At time \( t \) seconds, where \( t > 0 \), a particle \( P \) has velocity \( \mathbf{v} \, \text{m s}^{-1} \) where

\[ \mathbf{v} = 3t^2\mathbf{i} – 6t^{\frac{1}{2}}\mathbf{j} \]

(a) Find the speed of \( P \) at time \( t = 2 \) seconds.

(b) Find an expression, in terms of \( t, \mathbf{i} \) and \( \mathbf{j} \), for the acceleration of \( P \) at time \( t \) seconds, where \( t > 0 \).

At time \( t = 4 \) seconds, the position vector of \( P \) is \( (\mathbf{i} – 4\mathbf{j}) \) m.

Part (a): Speed at \( t=2 \)

Step 1: Calculate velocity vector at \( t=2 \)

💡 What are we asked to find? We need the speed. Speed is the magnitude of the velocity vector. First, we must find the velocity vector when \( t=2 \).

✏ Working:

Substitute \( t=2 \) into the expression for \( \mathbf{v} \):

\[ \mathbf{v} = 3(2)^2\mathbf{i} – 6(2)^{\frac{1}{2}}\mathbf{j} \] \[ \mathbf{v} = 3(4)\mathbf{i} – 6\sqrt{2}\mathbf{j} \] \[ \mathbf{v} = 12\mathbf{i} – 6\sqrt{2}\mathbf{j} \]

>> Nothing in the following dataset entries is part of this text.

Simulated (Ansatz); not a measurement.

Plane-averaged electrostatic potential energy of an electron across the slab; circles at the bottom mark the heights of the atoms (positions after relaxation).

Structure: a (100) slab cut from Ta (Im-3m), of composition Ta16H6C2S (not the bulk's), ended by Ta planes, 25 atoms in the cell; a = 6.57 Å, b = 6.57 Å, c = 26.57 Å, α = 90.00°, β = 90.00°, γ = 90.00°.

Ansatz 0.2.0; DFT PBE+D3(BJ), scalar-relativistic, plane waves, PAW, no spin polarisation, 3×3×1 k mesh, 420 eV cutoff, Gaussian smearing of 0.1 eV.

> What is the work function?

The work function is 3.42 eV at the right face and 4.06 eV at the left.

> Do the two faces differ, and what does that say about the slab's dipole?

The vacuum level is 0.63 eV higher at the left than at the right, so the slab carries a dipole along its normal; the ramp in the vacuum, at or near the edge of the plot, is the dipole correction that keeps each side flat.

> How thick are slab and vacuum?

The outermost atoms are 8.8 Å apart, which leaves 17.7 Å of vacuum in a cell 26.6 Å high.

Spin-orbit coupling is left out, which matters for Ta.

Step 2: Calculate the magnitude

💡 How do we find speed? Use Pythagoras’ theorem on the vector components.

✏ Working:

\[ \text{Speed} = \sqrt{12^2 + (-6\sqrt{2})^2} \] \[ \text{Speed} = \sqrt{144 + (36 \times 2)} \] \[ \text{Speed} = \sqrt{144 + 72} = \sqrt{216} \]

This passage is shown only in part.